Rigidity and reconstruction in matroids of highly connected graphs

TL;DR

This paper investigates conditions under which highly connected graphs can be uniquely reconstructed from certain matroid families, establishing equivalences and characterizations of properties related to graph reconstruction.

Contribution

It provides a complete characterization of Whitney and Lovász-Yemini properties for graph matroid families, extending previous results and linking these properties to graph reconstruction.

Findings

Unbounded matroid families have Whitney and Lovász-Yemini properties simultaneously.

Complete characterization of these properties in the bounded case.

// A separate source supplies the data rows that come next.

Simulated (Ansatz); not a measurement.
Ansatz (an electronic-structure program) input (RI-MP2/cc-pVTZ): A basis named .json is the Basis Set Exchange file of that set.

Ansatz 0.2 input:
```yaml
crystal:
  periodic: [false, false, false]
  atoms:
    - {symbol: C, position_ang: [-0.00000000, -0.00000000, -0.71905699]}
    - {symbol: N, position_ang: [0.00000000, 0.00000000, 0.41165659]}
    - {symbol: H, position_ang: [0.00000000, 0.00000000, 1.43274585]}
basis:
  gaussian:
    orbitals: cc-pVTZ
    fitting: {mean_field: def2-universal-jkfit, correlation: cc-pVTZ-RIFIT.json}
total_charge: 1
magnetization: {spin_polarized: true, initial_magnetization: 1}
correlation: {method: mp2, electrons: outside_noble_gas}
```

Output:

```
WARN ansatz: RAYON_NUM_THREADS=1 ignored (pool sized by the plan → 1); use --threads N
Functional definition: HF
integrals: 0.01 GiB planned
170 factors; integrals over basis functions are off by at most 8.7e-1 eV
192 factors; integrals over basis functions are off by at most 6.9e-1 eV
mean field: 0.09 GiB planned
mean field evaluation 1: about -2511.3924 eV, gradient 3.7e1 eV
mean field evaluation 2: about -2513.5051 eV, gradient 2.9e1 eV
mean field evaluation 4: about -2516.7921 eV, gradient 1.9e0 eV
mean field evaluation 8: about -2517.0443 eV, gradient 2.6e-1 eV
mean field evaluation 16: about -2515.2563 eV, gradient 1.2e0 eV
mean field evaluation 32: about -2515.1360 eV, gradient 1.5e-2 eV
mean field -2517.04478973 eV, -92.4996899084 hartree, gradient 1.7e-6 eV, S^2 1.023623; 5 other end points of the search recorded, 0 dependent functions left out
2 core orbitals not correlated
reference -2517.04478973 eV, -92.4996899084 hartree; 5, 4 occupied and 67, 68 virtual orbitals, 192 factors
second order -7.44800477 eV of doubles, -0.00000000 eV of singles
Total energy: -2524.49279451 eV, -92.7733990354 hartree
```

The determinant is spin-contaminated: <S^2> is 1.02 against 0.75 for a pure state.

Union of graph matroid families inherits the Whitney property.

Abstract

A graph matroid family $\mathcal{M}$ is a family of matroids $\mathcal{M}(G)$ defined on the edge set of each finite graph $G$ in a compatible and isomorphism-invariant way. We say that $\mathcal{M}$ has the Whitney property if there is a constant $c$ such that every $c$-connected graph $G$ is uniquely determined by $\mathcal{M}(G)$. Similarly, $\mathcal{M}$ has the Lov\'asz-Yemini property if there is a constant $c$ such that for every $c$-connected graph $G$, $\mathcal{M}(G)$ has maximal rank among graphs on the same number of vertices. We show that if $\mathcal{M}$ is unbounded (that is, there is no absolute constant bounding the rank of $\mathcal{M}(G)$ for every $G$), then $\mathcal{M}$ has the Whitney property if and only if it has the Lov\'asz-Yemini property. We also give a complete characterization of these properties in the bounded case. As an application, we show that if some graph matroid families have the Whitney property, then so does their union. Finally, we show that every $1$-extendable graph matroid family has the Lov\'asz-Yemini (and thus the Whitney) property. These results unify and extend a number of earlier results about graph reconstruction from an underlying matroid.